GUEST BLOGGER: JIM STARR
As the first instalment of our new Guest Blogger series we invited Bristol-based artist Jim Starr who is currently exhibiting at The Square – to tell us a little more about how his art practice has developed and share a few photos with us of his work and studio. Jim comments:
Almost 20 years of screen printing, painting and drawing and 30 years of watching birds and enjoying wild places has inspired my exhibition at The Square. Whilst studying at Art College in London I managed to fit in several overseas trips as an expedition artist. My interest in the outdoors ran parallel with my life in the city. Initially training as an illustrator and specialising in screen printing I was heavily influenced by Andy Warhol and Robert Raushenberg and many other painter-printmakers. For the last 15 years I have mined a rich seam of pop culture and street influences.
The works in my ‘Birds of Paradise’ series are massive change in direction brought about partly by a large commission in London last year and a reconnection with the outdoors more recently. The commission forced me to abandon printmaking and go back to painting. The more frequent weekends away in wild places and more time spent in nature made me question the content of the work. Overwhelmed by the flat expanse of the Thames ( often grey and muddy) I started to look towards the edges of the river – the wildlife: Herons, Gulls and Cormorants. Light and mood took over from the usual content of flat (but bright) colours and graphic elements of earlier work. The size of the pieces made the paintings more loose and painterly. Instead of looking at contemporary work I found myself looking back at Turner, Whistler and Monet.

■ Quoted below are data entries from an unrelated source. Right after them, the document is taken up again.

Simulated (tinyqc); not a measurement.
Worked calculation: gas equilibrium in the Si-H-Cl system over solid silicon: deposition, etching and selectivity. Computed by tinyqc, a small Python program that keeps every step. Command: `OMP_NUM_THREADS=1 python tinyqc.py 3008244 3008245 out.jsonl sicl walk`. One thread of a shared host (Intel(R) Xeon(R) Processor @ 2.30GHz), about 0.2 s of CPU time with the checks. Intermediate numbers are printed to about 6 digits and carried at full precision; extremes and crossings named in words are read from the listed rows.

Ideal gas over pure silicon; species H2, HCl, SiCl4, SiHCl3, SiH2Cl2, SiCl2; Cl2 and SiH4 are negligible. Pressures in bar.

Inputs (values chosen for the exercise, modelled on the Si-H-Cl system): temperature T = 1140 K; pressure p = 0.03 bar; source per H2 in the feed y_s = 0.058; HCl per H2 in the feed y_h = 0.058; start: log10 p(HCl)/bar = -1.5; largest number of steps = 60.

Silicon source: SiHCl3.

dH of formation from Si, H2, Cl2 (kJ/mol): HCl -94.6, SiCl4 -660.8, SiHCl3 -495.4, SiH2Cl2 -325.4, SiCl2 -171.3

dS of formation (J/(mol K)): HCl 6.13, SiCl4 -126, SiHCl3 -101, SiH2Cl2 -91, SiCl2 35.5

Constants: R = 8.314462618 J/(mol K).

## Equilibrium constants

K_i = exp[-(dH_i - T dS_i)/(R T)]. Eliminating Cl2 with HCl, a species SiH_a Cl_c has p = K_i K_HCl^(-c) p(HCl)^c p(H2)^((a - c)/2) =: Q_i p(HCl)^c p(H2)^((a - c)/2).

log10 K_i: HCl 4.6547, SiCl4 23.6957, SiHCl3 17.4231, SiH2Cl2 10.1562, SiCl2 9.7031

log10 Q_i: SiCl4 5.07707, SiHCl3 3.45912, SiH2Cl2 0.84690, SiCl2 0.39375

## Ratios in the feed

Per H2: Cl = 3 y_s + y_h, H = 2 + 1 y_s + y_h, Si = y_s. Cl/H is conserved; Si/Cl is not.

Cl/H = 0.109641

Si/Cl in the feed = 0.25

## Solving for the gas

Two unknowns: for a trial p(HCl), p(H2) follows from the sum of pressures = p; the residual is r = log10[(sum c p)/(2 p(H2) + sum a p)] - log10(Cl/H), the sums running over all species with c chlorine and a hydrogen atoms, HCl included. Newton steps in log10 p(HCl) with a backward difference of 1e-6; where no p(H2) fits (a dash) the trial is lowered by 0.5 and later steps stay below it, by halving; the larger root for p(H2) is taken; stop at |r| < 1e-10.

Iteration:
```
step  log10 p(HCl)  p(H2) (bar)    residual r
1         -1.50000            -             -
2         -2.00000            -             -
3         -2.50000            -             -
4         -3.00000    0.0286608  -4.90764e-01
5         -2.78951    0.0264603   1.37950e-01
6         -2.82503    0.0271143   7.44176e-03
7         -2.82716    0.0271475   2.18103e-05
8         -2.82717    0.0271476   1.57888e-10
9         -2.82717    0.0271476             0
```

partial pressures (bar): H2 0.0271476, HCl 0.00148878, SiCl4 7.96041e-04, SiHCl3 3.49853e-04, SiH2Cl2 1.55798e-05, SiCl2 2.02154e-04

I started to look closer again at birds. Their shape, feel and character and the hundreds and thousands of possibilities they present for making paintings. Herons – elegant when perched or resting and sometimes ungainly and comical on the move. Birds of prey – ‘ top guns ‘ of the avian world, evolved to perfection, sleek in flight and regal when at roost.
Also featuring in The Square show are a series of portraits of friends in Bristol. Having always loved science fiction, fantasy art and film I created a series of masked figures. Again the initial inspiration was fired by a commission, this time in the form of a Medusa – based loosely on a version of an earlier piece called Venice Princess. A trip to Venice several years ago and research into the Carnival provided a rich source of material for these pieces. The final portraits are a composite of abstract painting and photographic screen-printed contortion.
From 2000 to 2008 my pieces were heavily inspired by ‘Pop’ using flat patches of bright colour contrasting with areas of sharp printed imagery. From 2008 onwards I started to work on more epic scale supports with household paints and spray cans. These developments coincided with my moving away from illustration and commercial printing onto more self-initiated themes.
The palette I used became softer and more subtle and the screen-printed elements of my work became more experimental and less reliant on ‘found’ imagery. Working directly with close friends as models I embarked on a series of portraits which were exhibited in 2012. Those images have proved to be a rich source of material and have been repeatedly reworked and refined into many new, finished pieces. These later works are an alluring suspension existing between the figurative and the abstract. They have an unconstrained luxurious application of paint relying on drips and splatters and ‘happy accidents’. The final image is a composite of abstract painting and photographic contortion. Each paint layer or print mark undergoes a process of destruction, addition and editing until a final outcome is achieved – organic serendipity!